Project: chromium Issues People Development process History Sign in
New issue
Advanced search Search tips
Starred by 2 users
Status: Fixed
Owner:
Closed: Oct 2
Cc:
Components:
EstimatedDays: ----
NextAction: ----
OS: ----
Pri: 2
Type: Bug



Sign in to add a comment
Miserable performance when storing booleans in typed arrays
Reported by kevin.g...@gmail.com, Sep 9 2013 Back to list
UserAgent: Mozilla/5.0 (Windows NT 6.1; WOW64) AppleWebKit/537.36 (KHTML, like Gecko) Chrome/29.0.1547.66 Safari/537.36

Steps to reproduce the problem:
1. Create a test case that stores booleans in a JS Array
2. Measure performance
3. Replace JS array with a typed array (i.e. Uint8Array) and appropriate type conversions
4. Measure performance

What is the expected behavior?
The typed array version should not perform dramatically slower

What went wrong?
I've attached two test cases which demonstrate the problem.

ByteVsBoolArray.zip contains a test case that runs the same algorithm using two array types - a JS array containing Booleans, and a Uint8Array containing 0/1. In Chrome (both release and canary) both test cases deliver equivalent performance, which is awesome! In Firefox the JS array case was dramatically slower, so I updated my compiler to use Uint8Array to store booleans.

ByteVsBoolArray2.zip contains the same test case as produced by the updated compiler. Now, both test cases run incredibly fast in Firefox, and run miserably slow in Chrome. Interestingly the test case that originally used a boolean array - Program_SieveBools - is considerably slower in Chrome despite the fact that it now uses a byte array.

My guess is that either the type hint generated by the compiler - (isNotPrime[candidate]) | 0) - or the use of 'true' and 'false' - isNotPrime[multiple] = true; along with Array.Erase - is causing Crankshaft to generate bad code or fail to optimize the test cases equivalently.

Did this work before? No 

Chrome version: 29.0.1547.66  Channel: stable
OS Version: 6.1 (Windows 7, Windows Server 2008 R2)
Flash Version: Shockwave Flash 11.8 r800

It seems reasonable to expect storing true/false into typed arrays to be efficient and coerce to 1/0 appropriately; doing this should be a cheap and consistent win across browsers in terms of memory usage if you're storing lots of boolean data. That it somehow isn't is surprising.
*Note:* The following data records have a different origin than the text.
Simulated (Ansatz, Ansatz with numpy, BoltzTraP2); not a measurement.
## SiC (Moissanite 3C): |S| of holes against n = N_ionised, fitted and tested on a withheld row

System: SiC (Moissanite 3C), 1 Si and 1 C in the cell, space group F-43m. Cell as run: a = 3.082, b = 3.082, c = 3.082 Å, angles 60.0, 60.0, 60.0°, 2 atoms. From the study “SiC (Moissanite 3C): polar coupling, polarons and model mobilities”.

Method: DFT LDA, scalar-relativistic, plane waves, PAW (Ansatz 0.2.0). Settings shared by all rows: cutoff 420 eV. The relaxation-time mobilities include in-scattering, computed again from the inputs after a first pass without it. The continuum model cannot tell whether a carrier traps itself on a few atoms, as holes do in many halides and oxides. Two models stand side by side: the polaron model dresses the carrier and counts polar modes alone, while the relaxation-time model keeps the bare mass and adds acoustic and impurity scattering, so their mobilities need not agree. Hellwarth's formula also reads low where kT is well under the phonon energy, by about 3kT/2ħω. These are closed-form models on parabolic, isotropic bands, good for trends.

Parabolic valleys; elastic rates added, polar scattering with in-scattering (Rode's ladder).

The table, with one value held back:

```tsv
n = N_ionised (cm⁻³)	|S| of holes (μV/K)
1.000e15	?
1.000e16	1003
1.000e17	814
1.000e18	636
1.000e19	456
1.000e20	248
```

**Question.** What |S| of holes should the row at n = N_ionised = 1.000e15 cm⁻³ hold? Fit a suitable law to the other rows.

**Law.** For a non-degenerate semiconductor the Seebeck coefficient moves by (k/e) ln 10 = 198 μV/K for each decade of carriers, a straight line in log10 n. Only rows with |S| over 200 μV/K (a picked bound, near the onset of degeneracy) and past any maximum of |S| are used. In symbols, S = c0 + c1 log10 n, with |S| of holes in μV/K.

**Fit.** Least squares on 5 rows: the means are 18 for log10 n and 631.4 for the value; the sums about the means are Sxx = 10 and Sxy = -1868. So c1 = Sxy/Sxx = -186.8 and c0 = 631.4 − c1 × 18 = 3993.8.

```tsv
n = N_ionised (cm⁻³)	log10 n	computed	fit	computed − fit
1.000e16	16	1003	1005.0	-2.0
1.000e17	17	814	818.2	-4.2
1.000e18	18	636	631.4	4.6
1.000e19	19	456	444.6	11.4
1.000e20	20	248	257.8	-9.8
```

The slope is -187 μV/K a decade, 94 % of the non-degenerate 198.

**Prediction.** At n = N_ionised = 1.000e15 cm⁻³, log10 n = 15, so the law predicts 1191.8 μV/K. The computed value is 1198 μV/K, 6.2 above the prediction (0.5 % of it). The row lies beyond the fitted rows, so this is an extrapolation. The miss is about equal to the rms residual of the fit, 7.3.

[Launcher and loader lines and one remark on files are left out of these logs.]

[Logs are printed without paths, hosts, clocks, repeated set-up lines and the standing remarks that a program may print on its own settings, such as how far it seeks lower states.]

The fact that *both* test cases get slower, but by different amounts, when they were originally both blazing fast suggests that some sort of ICs or type information are getting polluted here and causing everything to fall apart.

Timing data:

ByteVsBoolArray in Chrome Version 29.0.1547.66 m
Sieve Bytes: 01948.00ms
Sieve Bools: 01931.00ms

ByteVsBoolArray2 in Chrome Version 29.0.1547.66 m
Sieve Bytes: 03633.00ms
Sieve Bools: 10158.00ms

ByteVsBoolArray in Firefox 25.0a2 (2013-09-07)
Sieve Bytes: 02570.00ms
Sieve Bools: 03625.00ms

ByteVsBoolArray2 in Firefox 25.0a2 (2013-09-07)
Sieve Bytes: 00286.00ms
Sieve Bools: 00321.00ms
 
ByteVsBoolArray.zip
168 KB Download
ByteVsBoolArray2.zip
172 KB Download
I tested my theory about what's wrong here and it appears to only be partially correct.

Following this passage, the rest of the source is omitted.